By: Thomas Barry
While the US Federal Reserve announced an interest rate this week, news in equity markets was dominated by Facebook’s scandal and global trade tariffs. Facebook has been rocked (down 13% for the week) as news emerged that Cambridge Analytica, a data analytics firm, improperly obtained information on over 50 million Facebook users. Cambridge Analytica played was used to deliver targeted advertising in Donald Trump’s 2016 US election campaign and several other political movements, including Brexit. The news prompted a large selloff as markets considered whether advertisers and users would stop using Facebook. Increased regulatory concerns did spark some worries in other data driven tech stocks like Google which was down almost 10%.

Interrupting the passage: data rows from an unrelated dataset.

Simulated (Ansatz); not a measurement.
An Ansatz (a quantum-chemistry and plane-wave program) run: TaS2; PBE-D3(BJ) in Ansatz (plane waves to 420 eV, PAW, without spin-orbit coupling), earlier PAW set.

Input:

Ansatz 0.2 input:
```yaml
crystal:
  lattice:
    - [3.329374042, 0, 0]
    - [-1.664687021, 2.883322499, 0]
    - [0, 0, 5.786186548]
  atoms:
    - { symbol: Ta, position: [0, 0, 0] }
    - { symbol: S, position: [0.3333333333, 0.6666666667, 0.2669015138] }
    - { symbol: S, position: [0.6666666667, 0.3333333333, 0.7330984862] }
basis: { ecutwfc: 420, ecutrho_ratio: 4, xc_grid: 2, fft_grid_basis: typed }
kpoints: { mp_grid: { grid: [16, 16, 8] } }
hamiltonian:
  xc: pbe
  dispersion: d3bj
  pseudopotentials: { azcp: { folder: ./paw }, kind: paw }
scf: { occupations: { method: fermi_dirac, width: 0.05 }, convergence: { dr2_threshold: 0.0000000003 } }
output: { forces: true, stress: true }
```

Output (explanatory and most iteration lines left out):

The biggest global moves came when the US unveiled even more extensive trade tariffs on China, covering over $50bn in goods. China’s retaliatory tariffs made the prospects of an all-out trade war more realistic. The S&P 500 fell 2.5% on Thursday, followed by the ASX 200 falling almost 2% on Friday. High yield defensive stocks were the least affected by the news as investors looked to them for safety.
The defensive mindsets coming from the trade tariff news saw gold have its second best week of the year, ending up at US$1344. Oil climbed higher to $65 as Trump appointed John Bolton as the new National Security Adviser. Bolton is perceived to have a more hawkish foreign policy stance which has investors considering whether that could lead to sanctions on Iran, including restricting oil supply. Other commodities were mixed on the threat of tariffs potentially denting global resources demand.
With trade tariffs on everyone’s mind, investors rushed to safer assets like the yen which traded below 105 yen per US dollar – its highest since November, 2016. The Australian dollar also received a boost at times throughout the week, as markets saw the possibility for Australian goods to replace US goods into China. However, it finished the week mostly flat being countered by US interest rate rises and the potential for a slowdown in global commodities demand.
Another clear theme coming from the desire for safe assets was the move back into bonds. US ten-year treasury yields fell 5 basis points to 2.8%. Although the US Federal Reserve raised the cash rate to 1.75%, the move was largely priced in by market yields already. The drop in yields was followed similarly in German, UK, Australian, and Japanese bond markets.
Bitcoin experienced another volatile week, at one point trading above US$9000. Several traders were concerned that the 50-day moving average price would fall below the 200-day moving average – a key technical signal that had not been crossed since 2015. Japanese regulatory pressure on cryptocurrency operators prompted further fundamental concerns with the currency.